What is an internship?

Carleton defines an internship as an experience that:

  • Provides “real world” experience beyond the classroom;
  • Benefits both the student and the internship provider;
  • Involves a high level of direct supervision, training, and mentoring;
  • Is defined by clear and attainable learning goals (as agreed on between the intern and supervisor in advance);
  • Lasts at least six weeks in length and (generally) provides at least 240 hours of professional experience; and, 
  • Can be domestic or international.

An internship is not the same as a short-term job or a volunteer experience.  An internship has structured learning goals and active supervision. IT provides the opportunity for you to gain experience that will make your resume stand out.  Internships can expand your self-knowledge and provide you with insights into various career fields. You will also gain marketable skills and make important contacts in your field of interest. Through an internship, you can apply your classroom knowledge in the workplace. You can find out what you like (or don’t like) about various types of work.  Organizations prefer to hire students who can demonstrate the practical work experience and skills gained through an internship.

Why should I do an internship?

  • Improve your chances of getting hired:  25 percent of employers surveyed indicated that their new college hires come from within the organization’s internship program.
  • Gain valuable experience: 55 percent of responding employers indicate that new college hires have previous internship experience.
  • Earn a higher salary: 64 percent of the employers say they pay new full-time hires with internship experience an average of 8.9 percent more than their inexperienced counterparts.

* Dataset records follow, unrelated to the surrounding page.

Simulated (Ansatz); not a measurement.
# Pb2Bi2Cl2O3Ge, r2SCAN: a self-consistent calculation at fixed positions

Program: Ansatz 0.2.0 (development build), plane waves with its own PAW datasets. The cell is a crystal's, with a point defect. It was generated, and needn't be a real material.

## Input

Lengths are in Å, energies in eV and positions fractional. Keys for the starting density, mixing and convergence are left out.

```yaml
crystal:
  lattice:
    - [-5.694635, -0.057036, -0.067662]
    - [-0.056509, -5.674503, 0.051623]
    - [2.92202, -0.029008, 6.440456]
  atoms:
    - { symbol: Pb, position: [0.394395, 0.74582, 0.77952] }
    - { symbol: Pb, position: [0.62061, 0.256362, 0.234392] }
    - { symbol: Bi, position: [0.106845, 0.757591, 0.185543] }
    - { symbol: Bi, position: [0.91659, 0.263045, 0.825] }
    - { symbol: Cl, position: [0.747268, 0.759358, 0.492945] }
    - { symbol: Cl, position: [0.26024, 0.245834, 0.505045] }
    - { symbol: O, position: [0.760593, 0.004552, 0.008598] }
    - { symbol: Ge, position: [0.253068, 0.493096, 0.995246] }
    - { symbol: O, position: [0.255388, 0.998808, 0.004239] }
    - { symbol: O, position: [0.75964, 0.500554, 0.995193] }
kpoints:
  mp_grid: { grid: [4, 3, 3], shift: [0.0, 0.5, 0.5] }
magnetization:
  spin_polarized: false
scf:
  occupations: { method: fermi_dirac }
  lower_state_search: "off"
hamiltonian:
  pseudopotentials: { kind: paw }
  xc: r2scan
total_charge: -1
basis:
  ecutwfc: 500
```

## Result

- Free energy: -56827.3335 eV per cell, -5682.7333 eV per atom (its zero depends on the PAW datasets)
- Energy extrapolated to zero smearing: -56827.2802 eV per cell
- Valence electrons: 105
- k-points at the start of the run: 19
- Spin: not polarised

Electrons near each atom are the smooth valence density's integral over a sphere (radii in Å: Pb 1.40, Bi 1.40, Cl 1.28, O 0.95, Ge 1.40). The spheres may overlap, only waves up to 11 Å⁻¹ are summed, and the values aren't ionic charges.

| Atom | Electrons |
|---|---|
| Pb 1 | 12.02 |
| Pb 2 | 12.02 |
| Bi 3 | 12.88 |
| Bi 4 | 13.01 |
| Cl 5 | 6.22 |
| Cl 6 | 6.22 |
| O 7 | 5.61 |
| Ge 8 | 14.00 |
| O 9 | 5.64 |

Source: National Association of Colleges and Employers Job Outlook Survey

What makes for a great internship? 

Students who have had great internships often talk about the importance of:  

  • A strong relationship with a supervisor:  A good internship allows you to work with a supervisor who will provide you with direction and support, and spend time mentoring you.
  • Learning: During an internship, you will learn much about an organization through direct experience. Other staff members can share their perspective to help you to understand more about roles and activities.
  • Goals:  Commit to some personal learning goals that you hope to fulfill during your internship.  Talk about them with your internship supervisor.  Check in with your supervisor periodically to check your progress.  After the internship, take some time to reflect on what you learned.
  • Flexibility and creativity: Think about how an organization can use utilize your existing skills.  What new skills could be gained by interning at this organization? Although some of the tasks you are asked to perform may be mundane, your time there will allow you to learn more about the field of work while building your skills. 
  • Self-discovery:  Use the internship to learn more about yourself.  Do I like to work alone or in a group? Do I prefer more formal settings or less formal?  Is it important to me that my colleagues share my personal values? Do I prefer working in larger or smaller organizations?

Whom should I talk to about finding an internship?

The Career Center!  SCAs (Student Career Assistants) can help you with basic questions about how to find internships, fund an internship, and get your application materials (resume, cover letter, and application forms) ready.  Counseling staff are always available to you by email, by appointment, or during drop-in hours.

How can I fund an internship?

Internships can be paid or unpaid.  The employer determines what, if any, compensation an intern would receive.  Many organizations, particularly non-profit organizations, do not have the funding to pay interns.  You may consider applying for Carleton funding to support unpaid internships. Please note that credit at Carleton can be earned regardless of whether the internship is paid or unpaid.